Former Democratic National Committee chairman Terry McAuliffe, now heading up Hillary Clinton's presidential campaign, said Thursday his candidate is the most electable Democrat and predicted a strong Iowa caucus finish - whenever the caucuses happen.
McAuliffe delivered a high-energy talk to two-dozen supporters -- mostly students -- on campus Thursday afternoon. Clinton is ahead in polls in 33 of the first 36 primary and caucus states, he said.
"The only states we're not up in, we're tied for the lead in North Carolina against Edwards, we are 3, 4 points behind Obama in Illinois and the same thing against Richardson in Michigan," said McAuliffe. "Besides that, she's doing great."
Still, he doubts Iowa polls that show Clinton in the lead. "We're probably in second place behind Edwards and moving." McAuliffe emphasized the amount of time Edwards has spent in Iowa since his 2004 presidential and vice-presidential campaigns.
"Iowa and New Hampshire will stay first, no matter how they have to move it," McAuliffe told reporters after the speech. "Nobody wants to go into `07. It doesn't impact us as much as it impacts some of the other candidates who don't have as much resources. They're trying to decide, `Do I go to Florida? Do I go to Michigan? Where do I go? And when do I go?'"

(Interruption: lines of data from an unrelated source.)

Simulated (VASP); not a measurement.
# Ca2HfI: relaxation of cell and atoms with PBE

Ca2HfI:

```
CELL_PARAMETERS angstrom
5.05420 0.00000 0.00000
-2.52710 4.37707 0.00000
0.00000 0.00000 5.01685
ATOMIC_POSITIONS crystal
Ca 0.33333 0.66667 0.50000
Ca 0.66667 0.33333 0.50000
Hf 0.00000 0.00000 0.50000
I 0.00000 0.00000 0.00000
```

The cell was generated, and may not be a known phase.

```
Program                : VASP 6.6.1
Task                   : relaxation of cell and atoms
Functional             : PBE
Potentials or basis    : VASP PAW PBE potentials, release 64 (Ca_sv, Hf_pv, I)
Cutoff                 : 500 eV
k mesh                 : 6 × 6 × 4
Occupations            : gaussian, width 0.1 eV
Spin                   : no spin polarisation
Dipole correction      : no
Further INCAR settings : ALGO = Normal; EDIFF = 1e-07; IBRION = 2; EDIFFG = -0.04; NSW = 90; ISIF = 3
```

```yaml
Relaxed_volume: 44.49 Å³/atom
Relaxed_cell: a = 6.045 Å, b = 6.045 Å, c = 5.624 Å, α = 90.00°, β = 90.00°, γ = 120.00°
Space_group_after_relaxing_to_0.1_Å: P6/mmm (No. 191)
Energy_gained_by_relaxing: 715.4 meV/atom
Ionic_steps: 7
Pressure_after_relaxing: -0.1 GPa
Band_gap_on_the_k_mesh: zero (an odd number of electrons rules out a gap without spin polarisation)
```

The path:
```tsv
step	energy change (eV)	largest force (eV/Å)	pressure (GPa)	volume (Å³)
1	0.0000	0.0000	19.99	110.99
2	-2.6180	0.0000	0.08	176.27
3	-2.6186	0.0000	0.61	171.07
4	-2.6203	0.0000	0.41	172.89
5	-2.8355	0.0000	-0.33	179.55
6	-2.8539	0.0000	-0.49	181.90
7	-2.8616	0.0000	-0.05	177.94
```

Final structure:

Noting that that very afternoon, the Michigan House of Representatives had joined the state's senate in moving to Jan. 15, he added, "they need to get some finality to this calendar."
Looking ahead to the next cycle, McAuliffe said wider reforms in the nomination process are needed.
"Once this is done, whoever wins, hopefully it's us, we've got to get the Democrats and Republicans together in a room early and work this out jointly together. I don't know if regional's the answer, a lot of people recommend that. I do know that people don't want it to go too early. People want broad representation in the process. Next time around people have got to know ahead of time where those states are going to be. The issue comes down to Iowa and New Hampshire. And there are many people, everybody knows (Michigan Sen.) Carl Levin and he's got every right to say what he likes. He just doesn't think, and he's very vocal; he doesn't think Iowa and New Hampshire should go first. I believe Iowa and New Hampshire have a special place, I'm of the idea that you've got to do things like this (event); you've got to go to the living rooms. They put you through the grinder with questions, which I think is a good process."
Nonetheless, McAuliffe said, "We will deal with whatever calendar is given to us. We are competing everywhere."
"It is over the evening of February 5," McAuliffe told the audience. "There are too many delegates at stake on the same day. Could be 60 percent. In five months this is over." While he was not overconfident, McAuliffe seemed to draw a picture of inevitability as he rapidly cited 20- and 30-point Clinton leads in large states.
With the nomination in hand, McAuliffe looked ahead to the general election and attacked the electability question that has hovered around the Clinton campaign. "Hillary today is the only candidate who wins the general election against every single Republican. She's the only one who beats Rudy Giuliani in New York and California," he said. "If we've got to compete in two of our blue states, like California and New York, that's trouble if we got to spend tens of millions of dollars defending what should be true blue states. We've got to win Ohio. Hillary today walks away with a double-digit lead in Ohio. Today we win Florida against every single Republican. We are ahead in Iowa today in the general. We are now tied for the (general election) lead in the state of … Texas."
McAuliffe has no doubts that the general election will be tough and expects the Republicans to attack.
"These guys are not going to give up power easily. You've got to be prepared. She knows what she's up against. They have thrown the kitchen sink at this woman. She has had it all. And guess what? She's still winning. Now she's out telling her story for the first time, and that's why her numbers keep going up, her negatives are going down. Why during the re-elect did Hillary carry 58 of 62 counties? She carried 37 counties that George Bush carried in New York, with over 60 percent of the vote. 'Cause they got to know her. She knows what's coming and we're ready with all of this; we're winning the general election. We're not going to let people define her."
"The Republicans are smart, they're tough. They go after our assets. They went after John Kerry's assets. He was in uniform and he'd served. They took a positive and tried to turn it into a negative. We're not going to let ANYBODY do that to Hillary Clinton. We are going to defend her and her record. We understand what's coming; some of the candidates have gotten a little … frisky already. We're going to defend her, but we're going to stay positive, 'cause that's what the public wants."
McAuliffe was reluctant to let anyone off the hook, pausing his talk every time someone left the room to push for a Clinton commitment.
"All of our candidates are great. I think probably collectively, the best field we've ever had," he said. "But I think what stands out is when people watch Hillary in those debates, and you've got the seven guys and Hillary up there, she stands out and everybody says `tomorrow, the woman could be commander in chief of the United States of America.'"
Despite the mention of gender, McAuliffe said, "I'm excited to elect the first woman president of the United States of America. But you're not going to elect her because she's a woman, you're going to elect her because she's strong, she's tough, she's experienced. But that is another benefit."